There are people who can tell us the answer. There are those who can teach us the difference between “intergendered” unions (between two people of different genders) and “monogendered” unions (between those of the same gender). In fact, there are plenty of them in our churches. Sadly, they get ignored, insulted, or shunned, yet they are the ones before whom we should all be quiet and listen.
Who, you ask? Simply those who feel long-term same-sex attraction (SSA), and who may have even acted on those feelings in gay relationships in the past but who came to decide, in their Christian commitment, to marry the opposite gender instead. Ex-gay Christians who have been happily married for years are the best instructors what the difference is. They have been there and can compare. It was to just these people that I turned to explore these questions of marriage in my doctoral qualitative research project[i] under Covenant Theological Seminary.
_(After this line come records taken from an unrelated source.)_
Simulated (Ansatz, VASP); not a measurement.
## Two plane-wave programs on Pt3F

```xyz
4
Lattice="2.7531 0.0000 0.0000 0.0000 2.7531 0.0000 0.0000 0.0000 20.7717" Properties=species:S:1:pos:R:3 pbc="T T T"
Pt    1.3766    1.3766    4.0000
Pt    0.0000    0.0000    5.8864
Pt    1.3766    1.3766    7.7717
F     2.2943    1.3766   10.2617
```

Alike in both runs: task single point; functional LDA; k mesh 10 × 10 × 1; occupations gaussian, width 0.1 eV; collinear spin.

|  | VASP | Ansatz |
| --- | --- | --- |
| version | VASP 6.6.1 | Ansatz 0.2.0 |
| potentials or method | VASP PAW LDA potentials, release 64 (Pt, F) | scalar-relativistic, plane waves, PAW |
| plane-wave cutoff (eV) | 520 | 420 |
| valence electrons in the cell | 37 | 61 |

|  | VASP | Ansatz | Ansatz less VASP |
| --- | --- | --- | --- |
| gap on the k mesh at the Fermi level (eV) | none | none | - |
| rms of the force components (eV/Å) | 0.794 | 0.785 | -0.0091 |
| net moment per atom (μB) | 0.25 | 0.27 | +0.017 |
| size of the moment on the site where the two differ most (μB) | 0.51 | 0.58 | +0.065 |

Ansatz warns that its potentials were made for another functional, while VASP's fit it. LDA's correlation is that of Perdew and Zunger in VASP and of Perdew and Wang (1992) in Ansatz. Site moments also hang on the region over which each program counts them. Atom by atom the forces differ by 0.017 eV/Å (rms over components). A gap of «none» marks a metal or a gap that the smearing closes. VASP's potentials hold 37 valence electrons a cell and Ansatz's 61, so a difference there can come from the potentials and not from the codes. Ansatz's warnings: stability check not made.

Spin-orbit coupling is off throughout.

I decided to limit the scope of my study to husbands with SSA, talking in depth with them about how their Christian wives, as women, made a difference in their relationships. Based on the national conversation, you might expect that finding such men would be formidable. Actually, they were not hard to find at all. Just how many “mixed-orientation couples”[ii] reside in America is unknown,[iii] but author and ex-wife of a gay man, Amity Pierce Buxton, who founded the Straight Spouse Network serving thousands of spouses in similar situations, estimates the number to be 2 million.[iv] Not all of these are Christian or happy, of course, but there seem to be plenty that are. I know because they have been teaching me. What did I learn?
LOVE LED TO GOOD SEX
As sociologists, psychologists, policy-makers, and marriage counselors have realized the failing health of the institution of marriage in this country, they have focused a great deal of attention on what makes marriages work well. The answer, upon which these folks have converged, can be summed up as emotional intimacy. A variety of disciplines now understand achieving emotional closeness to be the prime determiner of a happy marriage. It is the thing that makes marriages last longer, grow stronger, and endure the more formidable shocks of life. It is the stuff of solid unions.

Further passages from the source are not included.